Fielding miscues glaring in another ugly Orioles loss, their seventh straight

In recent years, the Orioles’ focus on playing strong defense helped them overcome some other weaknesses, like not having power arms or a consistent batting order. But as the Orioles have bottomed out this season, owning baseball’s worst record, the team’s biggest decline might be on defense.

The Orioles committed three errors in their 8-5 loss to the New York Yankees on Saturday, and not only did all three of those errors come in the same inning but came on a string of three consecutive plays in the sixth that allowed the visitors to score two costly runs.

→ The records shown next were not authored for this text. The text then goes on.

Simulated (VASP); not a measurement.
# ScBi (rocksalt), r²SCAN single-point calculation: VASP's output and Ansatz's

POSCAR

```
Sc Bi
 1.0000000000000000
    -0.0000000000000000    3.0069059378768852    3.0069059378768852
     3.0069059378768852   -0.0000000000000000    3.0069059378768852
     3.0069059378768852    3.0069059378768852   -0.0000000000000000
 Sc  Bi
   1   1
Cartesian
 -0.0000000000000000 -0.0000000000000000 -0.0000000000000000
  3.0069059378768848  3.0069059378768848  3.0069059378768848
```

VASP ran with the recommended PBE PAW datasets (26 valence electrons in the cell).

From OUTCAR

Combine that with other plays that could have been made on defense that the Orioles didn’t convert and it might have been the team’s worst collective defensive performance in a season of struggles in that department. The Orioles (17-41) entered the day ranked last in the majors with minus-51 defensive runs saved, 11 runs behind the next worst team – the Philadelphia Phillies.

“There’s a lot of things that happened in that game, but those are some things that we know have been a challenge,” Orioles manager Buck Showalter said. “Especially against a good team, you can’t do those things. I’ve said many times, you look out at the error column at the end of a game, it usually tells you who won the game. The players are so good at this level, giving them extra outs just seems to always, it may not bite you that inning, but it makes you do a lot of different things. And we had some other things that didn’t show up in the error column, too.”


The Orioles broke a pair of humiliating hexes and scored more than three runs for the first time in a week, but still fell to the Yankees Saturday to see their losing streak extend to seven games.

Center fielder Adam Jones, who was charged with two errors — one fielding and one throwing — in the sixth inning, said there are good defenders on this Orioles team, but collectively this year’s club has given up way more outs on defense than its predecessors.

“Efficiency,” Jones said. “I was telling [pitcher Andrew] Cashner on the bench, individually we’ve got a really good team. Collectively, we haven’t played well together. I think it’s the efficiency. Balls put in play, we usually make the outs. Playing for 27 outs was a main part of our team. Right now, it seems like we’re playing 30-33 outs sometimes, and in the major leagues you can’t allow that. You have to play 27 outs. … We thrived on playing 27 outs, and when you don’t – when any [team] doesn’t in the big leagues – they suffer the consequences of the other teams.”

The Orioles entered Saturday’s sixth inning – which was played through steady rain – trailing 4-2 as Kevin Gausman allowed a pair of early two-run homers.

After Giancarlo Stanton opened the inning with a single, Gary Sánchez hit a ball to shortstop that was a tailor-made double play. Manny Machado made an underhand feed to Jonathan Schoop for the force out at second, but Schoop’s throw sailed high and past Chris Davis at first, allowing Sánchez to reach and move up to second base.

It only got worse from there. Didi Gregorius hit a sinking line drive to center that Jones attempted to field a short-hop, but the ball skipped past him allowing Sánchez to score from second. Gregorius advanced to second on the error to get into scoring position.

Aaron Hicks then hit a bloop single to center that Jones fielded on one hop, but he made a wild throw home that was out of the reach of both Machado and third baseman Danny Valencia to cut off, allowing Hicks to take second while Gregorius scored to give New York a 6-2 lead. That chased a frustrated Gausman.

The throwing error charged to Jones gave Orioles outfielders seven throwing errors this season, which is fourth most in the majors. Orioles outfielders entered Saturday with a majors-worst minus-21 defensive runs saved.

Then there are the plays that weren’t errors that likely could have been made but weren’t and hurt the Orioles.

In the eighth inning, Gregorius hit a slow-rolling ball to the right side that went past Davis, who was playing off the line and just in front of the outfield grass, and into right field. Gregorius’ hit had a hit probability of just 5 percent, the lowest of any base hit on the day and the third lowest of any ball put in play in the game. After the game, Showalter said that Davis didn’t see the ball off the bat.

Gregorius’ hit opened the gates for a two-run inning off reliever Mychal Givens. Gregorius stole second base and scored on Hicks’ single. Miguel Andújar then doubled to score Hicks to give the Yankees an 8-4 lead.

Then Greg Bird doubled to start the ninth, when for the second straight night, Joey Rickard took a bad route on a line drive into right-center field and it sailed over his glove past him.

“It’s tough on pitchers,” Showalter said. “I think I’m more concerned with the plays that don’t show up as errors. Physical errors and stuff like that. … That’s why you get fooled so much with analytics by stuff that doesn’t show up in an error column.”